What is Lender of Last Resort (LoLR)?

In the initial period of central banking, the central bank in every country performed two basic functions which strategically positioned it at the centre of the financial system. The first function was that of note issue. Second one is the lender of last resort (LoLR) facility extended by central banks to commercial banks.

Under LoLR, the central bank provides emergency money or liquidity to the bank when the latter faces financial stringency. When the central bank extends financial help, the bank can escape from the liquidity crisis. Thus, LoLR is a financial safety net provided by the central bank to commercial banks.

LoLR was the kingpin part of central banking, though it was used in rare circumstances when the bank concerned was on the verge of failure. The LoLR has inarguably strengthened the position of central bank as the banker’s bank.

Providing financial help during the crisis time can be also viewed as a reciprocal measure offered by the central bank. This is because, banks in general holds a certain percentage of their deposits as cash reserves with the central bank. LoLR and the reserve holding have empowered central banks to administer regulatory and supervisory measures on the banking system.

Lender of last resort’ (LoLR) thus, is an exclusive function of a central bank, whereby it lends money to support financial institution facing temporary liquidity stress after exhausting recourse to the market and whose failure is likely to have systemic implications.

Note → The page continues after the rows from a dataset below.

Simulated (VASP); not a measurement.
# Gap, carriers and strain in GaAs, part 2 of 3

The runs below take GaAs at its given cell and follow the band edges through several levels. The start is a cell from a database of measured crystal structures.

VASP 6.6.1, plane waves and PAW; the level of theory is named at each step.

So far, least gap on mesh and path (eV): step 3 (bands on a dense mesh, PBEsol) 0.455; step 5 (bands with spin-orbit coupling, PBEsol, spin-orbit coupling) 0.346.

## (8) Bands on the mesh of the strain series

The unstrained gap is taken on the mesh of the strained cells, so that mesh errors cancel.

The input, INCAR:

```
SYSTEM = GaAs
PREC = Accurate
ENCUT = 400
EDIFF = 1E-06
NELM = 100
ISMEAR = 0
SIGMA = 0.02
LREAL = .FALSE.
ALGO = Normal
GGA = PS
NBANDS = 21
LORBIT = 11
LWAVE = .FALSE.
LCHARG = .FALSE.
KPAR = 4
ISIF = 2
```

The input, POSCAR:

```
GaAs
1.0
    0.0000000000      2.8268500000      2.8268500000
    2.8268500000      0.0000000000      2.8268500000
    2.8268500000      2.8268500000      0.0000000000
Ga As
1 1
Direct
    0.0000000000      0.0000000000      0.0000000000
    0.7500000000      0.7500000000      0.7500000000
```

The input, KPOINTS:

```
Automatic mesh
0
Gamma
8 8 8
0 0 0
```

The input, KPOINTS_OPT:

Though LoLR is last source of funds, whether or not LoLR should be extended to a crisis ridden bank is left to the central bank itself. In 2007, when British bank Northern Rock faced failure, the Bank of England, which is the central bank there, has not provided the LoLR. As a result, the bank failed.

Many in the central banking field believe that unlimited extension of LoLR will make banks to take too much risk, expecting that the central bank will comes to the rescue of a risk taking and failing bank.